Wednesday 31 March 2010

Flying

23 Mar 2010

I have a carbon footprint the size of Nebraska.

It's a little unfair. I'm a vegetarian*, and apparently that's good. I have no children, also good apparently, and no pets. I don't have a car. Lovely. But I flew to Australia three times in 2009, so I think I would have to live off locally-sourced salad and sleep in a ditch until I'm 77 before I pay that one off.

It's all rather depressing. And not really for me. Air Travel has shrunk the world - the ability to leave your family behind in a different country, work somewhere else and yet still see them at Christmas has sent people criss-crossing around the world leaving a tiny trail of filaments behind them, always connecting them to where they started via many nodal points and making sure they never get lost.

But the world is changing back. It's getting bigger. And I worry about all those people who made life choices on the basis of ease of travel and are beginning to feel a bit like a sun-bather finding out they're on a sand bank whilst the tide flows in. It can't be nice.

I've watched the main parties trying to sort out their policies on this with some interest. The Tories, influenced perhaps by the 'shampoo-crusties' of Plane Stupid, have made a big fuss of targeting air travel in their policies, though in their usual half-arsed way they are only planning to slow the increase in air travel (and I can't help but think part of their anti-plane zeal is due to pricing out all those nasty foreigners they're so concerned about coming here). Labour fucked up when they raised taxes on long-haul flights and did nothing to short-haul flights, despite the fact that mile for mile short haul flights are more damaging** and - and this is the important bit - can be achieved by other transport methods. It didn't come across as the most coherent policy I've ever come across, but it does explains their passion for an extra runway at Heathrow - more long-haul flights means many times more the £20 levy. Help the treasury or help the environment - fly to Honolulu, your country needs you.

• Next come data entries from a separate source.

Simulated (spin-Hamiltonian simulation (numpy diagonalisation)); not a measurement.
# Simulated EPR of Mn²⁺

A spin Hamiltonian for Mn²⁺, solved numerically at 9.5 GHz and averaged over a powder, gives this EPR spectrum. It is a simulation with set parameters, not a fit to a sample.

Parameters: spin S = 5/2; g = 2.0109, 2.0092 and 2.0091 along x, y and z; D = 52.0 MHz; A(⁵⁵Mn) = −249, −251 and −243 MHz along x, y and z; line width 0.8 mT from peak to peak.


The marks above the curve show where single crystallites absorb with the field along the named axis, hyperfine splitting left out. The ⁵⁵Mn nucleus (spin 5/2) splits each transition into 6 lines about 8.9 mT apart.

Maybe all the flying is because "the rich are flying more". Maybe it's because of the family from Pakistan who have relatives in Dubai, London and Seattle. Maybe it's because as long as you have no luggage and a good deal of patience you can fly Ryanair to Sweden for the price of a Ryanair sandwich***. I don't know. But restraining air travel - however necessary - will mess up more people's lives than almost any other change we're going to have to make in the years to come.


* there was a piece in The Guardian recently that "debunked" this, claiming that dairy is more "carbon intensive" and therefore that lacto-oovo veggies are destroying the world. Yes, McDonald's is cutting down the rain-forest to make the little squares of processed cheese for its burgers. Daft. Especially when you reread the piece and realise they are saying that hard cheese is more intensive than chicken. Is there a vegetarian on the planet who has ever claimed that their beneficial environmental impact is down to all the fucking chickens that no longer need to be kept in a shed in Norfolk? I don't think so.
** 60% worse per mile. But of course, but the time you have flown 600% times as far this is a bit like a builder fucking your house up so badly that they have to charge you for an extra year's work but telling you they'll give you a 10% discount on their daily rate. I bet they'd do that, too.